The world of television would not be the same as it is today without the discovery of fully colored television systems. Even though they were considerably harder to make, many inventors around the world strived to create such device, and enable millions of people to see wireless broadcasts that were reproduced in lifelike colors. Such efforts first started in the experimental stage during late 19th century, first prototype came in 1928, public broadcasting in 1940, public adoption in mid 1960s, and disappearance of black and white broadcasts in mid seventy.
The first attempts for creating color television started from immediately after the creation of first mechanical black and white televisions in 1880s. While French inventor Maurice Le Blanc proposed creation of mechanical color television, it was Polish inventor Jan Szczepanik patented a color television system in 1897, managing to achieve color reproduction by using selenium photoelectric cell, electromagnet, prism and oscillating mirror. Sadly, this system did not work well and this invention remained unsuccessful.
Successful prototype of mechanical television system came from Scottish inventor John Logie Baird, who after managing to create black and white television set from common materials (bicycle lamps, cardboard, biscuit tin, string and daring needles) tackled the problem of colors. His solution involved use 3 light sources and 3 spiraling discs that combined their rays of primary light to create visible color image. He demonstrated his invention on July 3, 1928, drawing amazement from the crowd that gathered in droves to see the 30 minute broadcasting of music and traditional Irish stories, and even first ever television commercial for Daily Mail. His mechanical devices received steady stream of updates through the years, but enormous pressure from more powerful and influential Marconi-EMI and Bell Laboratories managed to push mechanical systems away from the spotlight. Baird however did not give up, and by 1940 he managed to create first fully electric television system that used cathode ray tube with two electron beams. By aiming electron at cyan and magenta phosphorus, he was able to reproduce limited color range of broadcasts.

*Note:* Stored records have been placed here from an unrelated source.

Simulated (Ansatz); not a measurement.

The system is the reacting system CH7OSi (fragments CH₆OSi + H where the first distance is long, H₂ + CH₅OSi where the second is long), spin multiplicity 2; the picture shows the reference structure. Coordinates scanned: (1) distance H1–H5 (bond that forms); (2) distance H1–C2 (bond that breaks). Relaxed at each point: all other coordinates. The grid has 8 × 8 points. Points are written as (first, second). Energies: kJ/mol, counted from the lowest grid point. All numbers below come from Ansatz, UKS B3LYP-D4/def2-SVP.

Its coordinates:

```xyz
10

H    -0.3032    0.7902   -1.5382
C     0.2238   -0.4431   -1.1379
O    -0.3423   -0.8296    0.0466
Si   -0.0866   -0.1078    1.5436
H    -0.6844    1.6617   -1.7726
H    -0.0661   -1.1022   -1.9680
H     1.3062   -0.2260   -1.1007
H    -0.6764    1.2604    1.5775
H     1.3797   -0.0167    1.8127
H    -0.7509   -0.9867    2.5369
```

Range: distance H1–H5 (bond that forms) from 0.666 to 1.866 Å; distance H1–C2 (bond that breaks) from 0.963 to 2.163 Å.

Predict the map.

After great success of black and white television broadcasting in United States, CBS researchers under the leadership of Peter Goldmark certified heavy and bulky mechanical television system in 1950, with first color broadcast happening on June of 1951. Because of high price, and low amount of color television content, black and white television sets remained in heavy use until mid-1960s even though many American television stations started adopting color broadcasting even from 1954. During first years of 1960, major television shows such as “Bonanza”, “Walt Disney's Wonderful World of Color”, “The Flintstones”, “The Jetsons” and “Ed Sullivan Show” all managed to attract large number of viewership, and in 1966 NBC decided that all their new programs will be produced in color. This marked the turning point in the world of television, with color sets becoming increasingly popular and black and white broadcasting being slowly phased out.
After adoption in United States, color television soon managed to spread across the world. Europe waited for the solidification of American standards and solution for all their early technical problems, finally introducing color PAL format in 1967. In the year 1972, sales of color television sets in the United States finally surpassed their black and white counterparts, who were by 1980s pushed to the niche markets (small portable sets, security video monitors, etc.).